TL;DR A glitch text generator doesn't swap your letters for fancy look-alikes — it stacks non-spacing Unicode combining marks on top of your normal letters so they drip above and below the line. Pure Zalgo maxes that out for a chaotic, unreadable "cursed" look; light glitch uses a few marks for subtler distortion. It copy-pastes, but it inflates your character count, gets stripped or filtered on some platforms, and is unreadable to screen readers — so keep it decorative.
You wanted the dripping, half-corrupted "cursed" text — the kind that looks like the comment section glitched out — and you want to copy-paste it into a bio, a username, or a caption. A glitch (or Zalgo) text generator does exactly that, and below you'll find real copy-paste samples plus the part most pages skip: how it actually works under the hood, and exactly where it breaks. The short version is that glitch text behaves very differently from a normal fancy text generator, and that difference decides where it'll survive and where it'll fall apart.
What glitch and Zalgo text really are
Most "fancy fonts" you've seen work by substitution: you type hello and the tool hands back 𝒽𝑒𝓁𝓁𝑜, where each letter has been swapped for a different Unicode character that was drawn to look cursive or bold. (That's the mechanic behind the main text generator, and the how bold text generators work explainer walks through it.)

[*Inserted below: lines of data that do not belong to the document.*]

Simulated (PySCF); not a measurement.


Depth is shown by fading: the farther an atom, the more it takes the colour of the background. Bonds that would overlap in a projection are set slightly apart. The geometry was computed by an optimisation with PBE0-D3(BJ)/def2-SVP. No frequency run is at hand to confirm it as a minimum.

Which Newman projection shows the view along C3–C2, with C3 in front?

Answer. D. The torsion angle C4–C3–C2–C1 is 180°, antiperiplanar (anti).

Glitch and Zalgo text do not work that way. Your normal letters stay exactly as they are. The generator stacks extra characters called combining diacritical marks on top of each one. These are the same accent marks used legitimately in everyday text — the acute over the e in café, the tilde over the n in señor, the dots over the u in über. In a glitch generator, though, the base stays as a plain letter and the marks pile on separately. They come mostly from the Unicode Combining Diacritical Marks block, U+0300–U+036F, which holds exactly 112 marks. Heavier generators reach larger stacks by also pulling from related blocks — Combining Diacritical Marks Supplement (U+1DC0–U+1DFF) and Extended (U+1AB0–U+1AFF) — for a few hundred marks in total.
The key property: a combining mark is non-spacing — in Unicode terms its category is Mn, with zero advance width (not to be confused with the separately named "zero-width" characters like U+200B). It doesn't take its own cell — it attaches to the character right before it and overlays it. So when a generator piles five, ten, or twenty marks onto a single letter, they all accrete above, through, and below that one letter, spilling past the baseline. Zalgo generators pull from marks that render above the letter, through the middle, and below it, and apply all three at once to get the "dripping in every direction" look. (Those neat up/mid/down buckets are how generator sites describe their sliders, not an official Unicode taxonomy — the standard just defines the block, and each mark's real position is set per-character.)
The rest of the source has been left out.